Fairuse image usage on BLP at id.wikipedia

import pywikibot
import time
site = pywikibot.Site('id', 'wikipedia')

Load list of fairuse images

Notes:

  • List generated from PetScan: link
  • "fairuse.txt" contains around 30k lines of text, each line is the name of file
fileList = []
with open("fairuse.txt") as f:
    for line in f:
        if (len(line) > 1):
            fileList.append(line)

Find out list of articles that uses these files

pageList = []
# Warning! Long running script!
for fileName in fileList:
    file = pywikibot.FilePage(site, fileName)
    pageList += [(page, fileName) for page in site.imageusage(file, namespaces=0)]
print(len(pageList))
44960
## (optional) save this list, so we could revisit this list later on
with open("fairuse-usage2.txt", "w") as f:
    f.write("\n".join([page.title() + ',' + fileName for page, fileName in pageList]))

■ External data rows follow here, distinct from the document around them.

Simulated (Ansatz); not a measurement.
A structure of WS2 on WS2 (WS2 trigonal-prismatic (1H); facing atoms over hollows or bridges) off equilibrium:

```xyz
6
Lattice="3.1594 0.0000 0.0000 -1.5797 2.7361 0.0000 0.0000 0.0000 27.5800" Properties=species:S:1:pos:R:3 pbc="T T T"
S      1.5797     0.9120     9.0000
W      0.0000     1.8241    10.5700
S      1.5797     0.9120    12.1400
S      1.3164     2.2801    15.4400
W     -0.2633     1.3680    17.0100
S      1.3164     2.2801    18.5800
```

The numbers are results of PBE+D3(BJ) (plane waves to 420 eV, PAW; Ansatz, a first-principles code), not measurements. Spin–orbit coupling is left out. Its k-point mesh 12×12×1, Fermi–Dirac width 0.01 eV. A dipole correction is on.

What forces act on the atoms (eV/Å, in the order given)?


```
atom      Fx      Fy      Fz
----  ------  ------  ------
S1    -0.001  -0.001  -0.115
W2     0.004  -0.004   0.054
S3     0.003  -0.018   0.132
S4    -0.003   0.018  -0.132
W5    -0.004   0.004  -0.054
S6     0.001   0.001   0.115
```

Find out list of categories these articles are in, find those inside "BLP" category

blpList = set()
# Another warning! Very slow script! Due to huge amount of API requests needed
for page, fileName in pageList:
    categories = site.pagecategories(page)
    for category in categories:
        if category.title(withNamespace=False).startswith("Orang hidup"):
            blpList.add((fileName, page, category))
print(len(blpList))
2847
# Print out one example
for fileName, page, category in blpList:
    print(fileName.strip(), page.title(), category.title())
    break
Berkas:Tjetjep-Muchtar-Solehbptcianjur.jpg Tjetjep Muchtar Soleh Kategori:Orang hidup berusia 64
with open("fairuse-blp3.txt", "w") as f:
    f.write("\n".join([fileName.strip() + ',' + page.title() + ',' + category.title() for fileName, page, category in blpList]))